Front and western side
|Location||Near the junction of Ripshin and Laurel Creek Roads, near Troutdale, Virginia|
|Area||76 acres (31 ha)|
|NRHP reference #||71000979|
|Added to NRHP||September 22, 1971|
|Designated NHL||November 11, 1971|
|Designated VLR||March 2, 1971|
Ripshin Farm, also known as the Sherwood Anderson Farm is a historic farm property at the junction of Routes 603 and 732 near Troutdale, Virginia, United States. It was developed as a summer home and later year-round home by writer Sherwood Anderson (1876-1941), and is where he wrote most of his later works. It was declared a National Historic Landmark in 1971.
Ripshin Farm is located in a rural setting in Virginia's southwestern hills, east of the village of Troutdale. It is set on a rise overlooking the confluence of Ripshin and Lauren Creeks, and is accessed by a long drive on the east side of Route 603 north of its junction with Route 732. The property consists of 76 acres (31 ha), much of which is wooded, but with views cleared to the west. It includes the main house, two small guest cottages, and a log cabin in which Anderson did his writing. The main house is 1-1/2 stories in height, with a central section of fieldstone flanked by log wings.

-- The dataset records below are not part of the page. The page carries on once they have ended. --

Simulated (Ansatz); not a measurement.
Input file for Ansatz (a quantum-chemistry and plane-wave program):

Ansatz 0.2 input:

The property was a small farm when Sherwood Anderson purchased it in 1925. He at first lived in a log cabin on the site, while the house was under construction. It would serve as his home and principal writing location until his death in 1941. Anderson was one of the first writers of his time to create candid depictions of the sometimes gritty aspects of life, and for his frankly self-revealing works. He was acknowledged as a major influence on a generation of writers, including William Faulkner, Stephen Vincent Benet and Eudora Welty. His most popular work, Dark Laughter, was completed here in 1925.